An Awk Primer/A Note on Awk in Shell Scripts

An Awk Primer

Awk is an excellent tool for building UNIX/Linux shell scripts, but there are potential pitfalls. Say we have a scriptfile named "testscript", and it takes two filenames as parameters:

   testscript myfile1 myfile2

If we're executing Awk commands from a file, handling the two filenames isn't very difficult. We can initialize variables on the command line as follows:

   cat $1 $2 | awk -f testscript.awk f1=$1 f2=$2 > tmpfile

The Awk program will use two variables, "f1" and "f2", that are initialized from the script command line variables "$1" and "$2".

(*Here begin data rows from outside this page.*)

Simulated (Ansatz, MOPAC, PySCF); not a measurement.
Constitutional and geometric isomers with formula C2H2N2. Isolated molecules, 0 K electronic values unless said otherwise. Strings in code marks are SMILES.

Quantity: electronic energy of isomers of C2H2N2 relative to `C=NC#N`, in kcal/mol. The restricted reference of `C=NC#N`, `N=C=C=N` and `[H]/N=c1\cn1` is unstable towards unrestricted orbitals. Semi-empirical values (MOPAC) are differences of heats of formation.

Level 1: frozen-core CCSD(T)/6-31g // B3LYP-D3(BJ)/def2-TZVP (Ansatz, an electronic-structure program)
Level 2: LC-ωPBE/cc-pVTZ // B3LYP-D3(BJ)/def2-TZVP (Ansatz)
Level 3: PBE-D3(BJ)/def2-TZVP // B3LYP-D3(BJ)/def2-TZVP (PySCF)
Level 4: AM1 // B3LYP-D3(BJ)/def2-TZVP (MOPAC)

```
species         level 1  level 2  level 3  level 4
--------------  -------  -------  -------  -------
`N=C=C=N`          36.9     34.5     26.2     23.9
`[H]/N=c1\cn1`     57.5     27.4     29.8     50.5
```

Where this measure gets obnoxious is when we are specifying Awk commands directly, which is preferable if possible since it reduces the number of files needed to implement a script. The problem is that "$1" and "$2" have different meanings to the scriptfile and to Awk. To the scriptfile, they are command-line parameters, but to Awk they indicate text fields in the input.

The handling of these variables depends on how Awk print fields are defined—either enclosed in double-quotes (" ") or in single-quotes (' '). If we invoke Awk as follows:

   awk "{ print \"This is a test: \" $1 }" $1

—we won't get anything printed for the "$1" variable. If we instead use single-quotes to ensure that the scriptfile leaves the Awk positional variables alone, we can insert scriptfile variables by initializing them to variables on the command line:

   awk '{ print "This is a test: " $1 " / parm2 = " f  }' f=$2 < $1

This provides the first field in "myfile1" as the first parameter and the name of "myfile2" as the second parameter.

Remember that Awk is relatively slow and clumsy and should not be regarded as the default tool for all scriptfile jobs. We can use "cat" to append to files, "head" and "tail" to cut off a given number of lines of text from the front or back of a file, "grep" or "fgrep" to find lines in a particular file, and "sed" to do search-replaces on the stream in the file.